Tadea Arias de Enríquez by Goya, ca. 1789
This portrait presents the lady at full length, dressed in the fashion of the time in a tulle gown with lace details. Goya perfectly captures the translucence of the fabric, through which we see the shimmer of the pink skirt the sitter wears underneath. At her waist the lady wears a wide black tulle band, which is also semi-transparent, and on the waistband she has pinned a lovely cameo brooch. Her hair, its abundant dark curls falling over her shoulders, reflects the French fashion of the moment, and her attire is completed by pointed-toe slippers with silver decorations and lambskin gloves, whose supple texture Goya has masterfully captured. Goya presents his model as though the viewer had come upon her in the act of pulling on her right glove, a detail that gives the portrait a relaxed and informal air and has the effect of bringing us into her world. These were qualities for which Goya was very much appreciated as a portraitist, and which he had learned from his English contemporaries, whose work he would have been familiar with through prints.

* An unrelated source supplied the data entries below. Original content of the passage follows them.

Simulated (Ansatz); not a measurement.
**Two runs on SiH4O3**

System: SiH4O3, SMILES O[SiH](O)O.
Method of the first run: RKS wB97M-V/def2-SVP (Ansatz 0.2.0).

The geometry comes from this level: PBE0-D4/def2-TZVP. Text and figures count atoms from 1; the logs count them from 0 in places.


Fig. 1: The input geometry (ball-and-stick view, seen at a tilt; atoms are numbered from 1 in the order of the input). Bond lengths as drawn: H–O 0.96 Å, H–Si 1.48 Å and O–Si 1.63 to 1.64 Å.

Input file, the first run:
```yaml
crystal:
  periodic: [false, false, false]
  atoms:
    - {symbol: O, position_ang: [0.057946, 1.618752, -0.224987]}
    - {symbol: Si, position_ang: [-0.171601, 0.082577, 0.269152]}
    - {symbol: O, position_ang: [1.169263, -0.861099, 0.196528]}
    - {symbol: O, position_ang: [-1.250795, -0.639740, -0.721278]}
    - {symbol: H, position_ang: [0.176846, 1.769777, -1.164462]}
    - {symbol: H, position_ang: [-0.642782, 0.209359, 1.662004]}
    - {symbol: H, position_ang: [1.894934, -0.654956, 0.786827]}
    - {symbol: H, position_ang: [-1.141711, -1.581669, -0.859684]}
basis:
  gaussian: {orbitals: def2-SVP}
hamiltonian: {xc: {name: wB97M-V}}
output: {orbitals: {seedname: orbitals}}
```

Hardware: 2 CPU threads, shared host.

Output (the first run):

Another English touch is the idea of portraying her in a garden, which forms the backdrop of the painting. Behind the lady we see a large marble urn with a coat of arms, and farther back we have a glimpse of cool foliage, with the grayish-green of the trees and plants. The natural setting in which the lady is framed, combined with her attitude and pose, persuades us to see her beauty as fresh and spontaneous, rather than artificial and contrived-although paradoxically, it is clear that both her attire and the presentation obey social and pictorial conventions. All this, combined with the somewhat cool gray-green tones of the picture and the inexpressiveness of the lady’s face, in contrast with the great care taken with details such as the lace and embroidery on the dress and the coat of arms, have suggested to some the hand of another of the favorite portraitists of the House of Osuna, Goya’s friend Agustín Esteve (1753-ca. 1820), with whose pictorial technique there are unquestionable similarities here. Still, in 1786, Goya had painted his splendid portrait of the Marquesa de Pontejos (National Gallery, Washington, dc), which has similar characteristics, although the latter is a canvas of evident originality and brilliant technique, revealing a profound character study of the young subject.
Identification of the lady in this portrait was made possible by the very detailed coat of arms in the lower left corner of the painting. She is Tadea Arias, who was born in Castromocho, Palencia, in 1770. She married Tomás de León, a captain who had retired from the American Regiment, and when she was widowed she took a new husband in 1793: Pedro Antonio Enríquez y Bravo, a captain in the infantry and a counselor-for-life in Vélez-Málaga, where the couple made their residence. Tadea was widowed yet again, and again remarried, this third time to Fernando Villanueva y Pardos.
The coat of arms, of the house of Arías joined to the house of León, indicates almost certainly that the portrait was done during Tadea’s first marriage-perhaps, indeed, specifically for that occasion, which took place in 1789. Her first husband had belonged to one of the Duke of Osuna’s regiments, and his brother was the administrator of the Duchess of Jabalquinto’s family’s assets. Pedro de Alcántara Tellez Girón y Beaufort Spontin (1810-1844), tenth Duke of Osuna and possessor of more noble titles and rents than any other person of his time, was one of Goya’s most important clients, and that may explain the connection between Tadea Arias, a member of the lesser nobility, and Goya (Mena Marqués, M.: El Greco to Goya. Masterpieces from the Prado Museum, Museo de Arte de Ponce, 2012, p. 128).